Fruitful RDF vocabularies are like cherries not bananas

The SEMIC style guide for semantic engineers is a very interesting document this is currently in review. It is part of a set of actions with the aim:

to promote semantic interoperability amongst the EU Member States, with the objective of fostering the use of standards by, for example, offering guidelines and expert advice on semantic interoperability for public administrations.

I am interested in the re-usability of RDF vocabularies: what is it that makes it easy or hard to take terms from an existing vocabulary and use them when creating a schema for describing something. That seems to me to be important for interoperability in a world where we know that there is going to be more than one standard for any domain and where we also know that no domain is entirely isolated from its neighbours which will have their own native standards. We need data at an atomic level that can persist through expressions conformant with different standards, and that is easiest if the different standards share terms where possible.

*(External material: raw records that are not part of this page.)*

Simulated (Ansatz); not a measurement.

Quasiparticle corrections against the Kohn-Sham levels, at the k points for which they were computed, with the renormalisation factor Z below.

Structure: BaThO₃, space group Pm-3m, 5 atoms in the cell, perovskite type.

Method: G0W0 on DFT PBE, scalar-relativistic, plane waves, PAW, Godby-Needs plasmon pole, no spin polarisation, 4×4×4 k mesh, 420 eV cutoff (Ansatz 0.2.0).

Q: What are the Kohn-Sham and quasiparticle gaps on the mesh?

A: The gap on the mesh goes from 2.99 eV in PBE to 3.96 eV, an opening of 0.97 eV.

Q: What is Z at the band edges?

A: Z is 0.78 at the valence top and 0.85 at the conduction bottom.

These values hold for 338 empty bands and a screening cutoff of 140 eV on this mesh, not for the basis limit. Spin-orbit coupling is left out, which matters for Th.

This idea of reusing terms from vocabularies is core to the idea of application profiles, and to the way that we conceive Dublin Core and LRMI terms being used, and indeed the way they are being used in the IEEE P2881 Learning Metadata work. One well known example of an application profile that reuses terms from Dublin Core is the Data Cataloguing Vocabulary DCAT which uses terms from Dublin Core, ODRL, FOAF, prov, and few terms created specifically for DCAT to describe entities and relationships according to its own conceptual domain model.

The SEMIC guidelines have lots of interesting things to say about reuse, including rules on what you can and cannot do when taking a terms from existing vocabularies in various ways including reuse “as-is”, reuse with “terminological adaptations” and reuse with “semantic adaptations”. I read these with special interest as I have written similar guidelines for Credential Engine’s Borrowed Terms policy. I am pleased to say we came to the same conclusion (phew). In discussion with the SEMIC authors that conclusion was described as “don’t cherry-pick”, that is: when you borrow or reuse a term from a vocabulary you must comply with everything that the–let’s use the O word here–ontology in which it was defined says about it. That’s not just the textual definition of the term but all that is entailed by statements about domain, range, relationships with other properties and so on. If the original ontology defines, directly or indirectly, “familyName” as being the name of a real person, then don’t use it for fictional characters.


“The problem with object-oriented languages is they’ve got all this implicit environment that they carry around with them. You wanted a banana but what you got was a gorilla holding the banana and the entire jungle.”

Joe Armstrong, Coders at Work

I want to cherry-pick. I am looking for cherries, not bananas! I am looking for “lightweight” ontologies, so if you want your terms to be widely reused please create them as such (and this is also in the SEMIC guidelines). Define terms in such a way that they are free from too much baggage: you can always add that later, if you need it, but others can be left to add their own. One example of this is the way in which many Dublin Core Terms are defined without a rdfs:domain declaration. That is what allowed DCAT and others to use them with any class that fits their own domain model. Where ranges are declared for Dublin Core Terms they are deliberately broadly defined. The approach taken by in some ways goes further by not using rdfs:domain and rdfs:range but instead defining domainIncludes and rangeIncludes where the value is “a class that constitutes (one of) the expected type(s)” (my emphasis): by being non-exclusive domainIncludes and rangeIncludes provide a hint at what is expected without saying that you cannot use anything else.

If you’re interested in this line of thinking, then read the special section of Volume 41, Issue 4 of the Bulletin of the Association for Information Science and Technology on Linked Data and the Charm of Weak Semantics edited by Tom Baker and Stuart Sutton (2015).